A single ticket sold in the Wolverine State hit all six numbers drawn Friday night to land the $1 billion Mega Millions jackpot. The prize had been climbing for 37 weeks with no winners through twice-weekly drawings. It now has reset to $20 million.

If you’re holding that valuable slip of paper, be aware that your life is about to change dramatically, experts say. And while you might be eager to claim your winnings, you don’t need to rush to headquarters immediately.

In other words, take a deep breath.

Protect your ticket and yourself

Assemble a team of pros

Before you head to lottery headquarters, you should assemble a team of experienced professionals: an attorney, accountant and financial advisor. 

“You want to have thoughtful [experts] guide you through the emotional side of winning but also the obligation that comes with having this kind of wealth,” said CPA Mark Alaimo, a member of the personal financial specialist committee for the American Institute of CPAs.

Someone on the team should also serve as a gatekeeper. That is, they can field requests from moochers or scammers or even friends and family members who end up wanting a piece of your windfall. 

The tax bill

You get to choose between taking your winnings as either a lump sum or an annuity paid over 30 years. For the $1 billion Mega Millions jackpot, the cash option — which most winners choose — is $739.6 million.

However, before it reaches you, 24% — $177.5 million — will be withheld for federal taxes. You can expect more to be due at tax time, thanks to the top marginal tax rate of 37%. Michigan state taxes, at a rate of 4.5%, would also be due or withheld.

Think philanthropically

One way to reduce your tax bill is to think charitably.
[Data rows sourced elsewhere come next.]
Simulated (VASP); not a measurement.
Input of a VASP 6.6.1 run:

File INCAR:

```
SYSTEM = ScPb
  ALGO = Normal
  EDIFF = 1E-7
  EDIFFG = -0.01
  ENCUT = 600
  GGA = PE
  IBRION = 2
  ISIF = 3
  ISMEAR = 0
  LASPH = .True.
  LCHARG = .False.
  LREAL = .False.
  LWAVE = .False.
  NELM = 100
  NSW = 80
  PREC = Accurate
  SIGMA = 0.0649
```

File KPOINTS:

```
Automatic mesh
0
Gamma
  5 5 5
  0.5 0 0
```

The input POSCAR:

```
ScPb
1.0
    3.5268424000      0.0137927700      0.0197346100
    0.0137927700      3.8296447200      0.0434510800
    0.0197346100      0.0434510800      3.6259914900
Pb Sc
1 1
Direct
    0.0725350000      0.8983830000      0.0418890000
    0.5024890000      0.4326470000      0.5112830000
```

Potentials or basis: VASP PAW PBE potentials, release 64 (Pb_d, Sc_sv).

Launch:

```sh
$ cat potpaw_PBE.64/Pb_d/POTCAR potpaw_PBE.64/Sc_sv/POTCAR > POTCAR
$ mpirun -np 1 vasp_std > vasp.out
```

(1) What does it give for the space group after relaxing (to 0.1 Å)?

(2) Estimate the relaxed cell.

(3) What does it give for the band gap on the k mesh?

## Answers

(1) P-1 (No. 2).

You can contribute cash, up to 60% of your adjusted gross income, to a public charity or a donor-advised fund and get a tax deduction for the amount in the year you make the donation.

You also could create a private foundation, donate income to it and then determine over time how to employ it. 

“A private foundation can run programs,” Alaimo said. “You could open and run a soup kitchen that’s owned by the foundation.

“With a donor-advised fund, you can only donate to [an existing] soup kitchen.”